2. ENSURE WORKERS ARE PAID NATIONAL MINUMUM WAGE The national living wage for workers aged 25 and over increases to £8.72 per hour on 1 April 2020. Other national minimum wage rates also increase on 1 April 2020, with hourly rates rising to £8.20 for workers aged 21 to 24, to £6.45 for workers aged 18 to 20 and to £4.55 for workers aged 16 or 17. TIP: Don’t forget you must keep adequate records of all payments so that you can show that your organisation has complied with the national minimum wage rules.

3. COMPLY WITH CHANGES TO WRITTEN STATEMENTS We have talked about this point in detail over the past month & today is the day that the changes finally take place. From 6 April 2020, the requirement to provide a written statement of terms and conditions extends to workers, not just employees. This includes casual and zero hours workers. The right to a statement no longer requires a minimum length of service and applies from the worker’s first day working for the organisation. RESOURCES: For a full list of all of the changes you need to make to comply with the above point please take a look at our last blog HERE.

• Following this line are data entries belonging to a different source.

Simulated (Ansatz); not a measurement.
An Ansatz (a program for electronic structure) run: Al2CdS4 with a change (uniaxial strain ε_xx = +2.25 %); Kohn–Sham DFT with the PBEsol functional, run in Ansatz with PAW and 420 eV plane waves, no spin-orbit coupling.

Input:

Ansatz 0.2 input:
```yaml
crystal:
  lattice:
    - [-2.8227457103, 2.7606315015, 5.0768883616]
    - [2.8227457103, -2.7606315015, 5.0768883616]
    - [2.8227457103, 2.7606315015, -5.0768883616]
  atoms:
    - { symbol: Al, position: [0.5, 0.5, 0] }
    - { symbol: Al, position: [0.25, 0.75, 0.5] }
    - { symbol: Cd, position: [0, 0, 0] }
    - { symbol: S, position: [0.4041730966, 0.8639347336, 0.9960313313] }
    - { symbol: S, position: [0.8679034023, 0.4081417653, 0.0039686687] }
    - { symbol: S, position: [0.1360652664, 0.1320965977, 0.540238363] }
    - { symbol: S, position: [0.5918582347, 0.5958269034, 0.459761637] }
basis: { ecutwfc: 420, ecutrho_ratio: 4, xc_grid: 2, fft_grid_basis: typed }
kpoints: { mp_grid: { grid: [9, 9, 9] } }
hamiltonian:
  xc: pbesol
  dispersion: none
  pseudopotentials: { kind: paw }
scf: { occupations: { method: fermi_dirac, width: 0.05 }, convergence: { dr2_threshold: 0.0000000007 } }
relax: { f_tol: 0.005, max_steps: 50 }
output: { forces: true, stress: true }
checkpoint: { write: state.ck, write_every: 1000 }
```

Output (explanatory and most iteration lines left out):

4. IMPLEMENT NEW RIGHTS TO PARENTAL BEREAVEMENT LEAVE & PAY Bereaved parents of a child who dies on or after 6 April 2020 have a new right to take up to two weeks’ parental bereavement leave with pay at a statutory minimum rate. The right, sometimes referred to as “Jack’s Law”, also applies to stillbirths occurring after 24 weeks of pregnancy. NOTE: Make sure that all line managers are fully trained and prepared on how to guide and manage parental bereavement leave.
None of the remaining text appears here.